Note: gpu.EmbeddingIndex.Search() does not currently accept a context, so this generator cannot cancel mid-kernel. It checks ctx before invoking the search.
func NewGPUBruteForceCandidateGen ¶
func NewGPUBruteForceCandidateGen(embeddingIndex *gpu.EmbeddingIndex) *GPUBruteForceCandidateGen
func (*GPUBruteForceCandidateGen) SearchCandidates ¶
type GPUExactScorer ¶
type GPUExactScorer struct {
// contains filtered or unexported fields
}
GPUExactScorer implements ExactScorer using GPU-accelerated exact scoring.

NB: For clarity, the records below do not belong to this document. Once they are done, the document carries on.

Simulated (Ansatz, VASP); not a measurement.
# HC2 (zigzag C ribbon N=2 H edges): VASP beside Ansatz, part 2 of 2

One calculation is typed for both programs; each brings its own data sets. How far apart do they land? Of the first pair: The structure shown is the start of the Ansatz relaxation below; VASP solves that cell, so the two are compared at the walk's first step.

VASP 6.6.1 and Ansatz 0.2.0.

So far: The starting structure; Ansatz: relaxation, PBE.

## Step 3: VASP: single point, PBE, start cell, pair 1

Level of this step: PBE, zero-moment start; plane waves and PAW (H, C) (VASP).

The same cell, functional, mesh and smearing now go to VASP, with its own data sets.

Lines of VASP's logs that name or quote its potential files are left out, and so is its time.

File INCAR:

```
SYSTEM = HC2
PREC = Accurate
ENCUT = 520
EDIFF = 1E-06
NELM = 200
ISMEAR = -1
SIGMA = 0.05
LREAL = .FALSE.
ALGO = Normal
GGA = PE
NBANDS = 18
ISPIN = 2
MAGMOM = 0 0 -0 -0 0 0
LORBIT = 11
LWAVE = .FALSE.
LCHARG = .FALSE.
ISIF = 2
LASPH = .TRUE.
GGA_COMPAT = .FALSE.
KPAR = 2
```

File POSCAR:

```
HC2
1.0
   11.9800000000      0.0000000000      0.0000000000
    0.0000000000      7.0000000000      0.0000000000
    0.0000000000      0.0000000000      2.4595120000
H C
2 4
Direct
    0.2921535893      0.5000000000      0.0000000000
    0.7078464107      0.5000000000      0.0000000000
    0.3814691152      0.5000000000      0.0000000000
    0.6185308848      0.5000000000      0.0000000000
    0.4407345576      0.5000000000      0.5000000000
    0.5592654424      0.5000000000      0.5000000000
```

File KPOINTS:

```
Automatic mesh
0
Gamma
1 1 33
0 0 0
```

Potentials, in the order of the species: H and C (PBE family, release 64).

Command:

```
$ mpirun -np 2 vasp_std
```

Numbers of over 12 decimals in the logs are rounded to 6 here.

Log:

Falls back to CPU if GPU is unavailable or unhealthy.
func NewGPUExactScorer ¶
func NewGPUExactScorer(embeddingIndex *gpu.EmbeddingIndex, cpuFallback *CPUExactScorer) *GPUExactScorer
NewGPUExactScorer creates a new GPU-based exact scorer.
func (*GPUExactScorer) ScoreCandidates ¶
func (g *GPUExactScorer) ScoreCandidates(ctx context.Context, query []float32, candidates []Candidate) ([]ScoredCandidate, error)
ScoreCandidates computes exact scores for candidates using GPU when available.
Note: Since EmbeddingIndex.Search() searches all vectors, we use it for candidate scoring by searching with a large k, then filtering to only the candidates we care about. This is not optimal but works with the current EmbeddingIndex API. A future PR will add ScoreSubset() for true subset scoring.
type GPUKMeansCandidateGen ¶
type GPUKMeansCandidateGen struct {
// contains filtered or unexported fields
}
GPUKMeansCandidateGen routes queries to the nearest k-means clusters and then scores only the vectors in those clusters using the GPU embedding index when available.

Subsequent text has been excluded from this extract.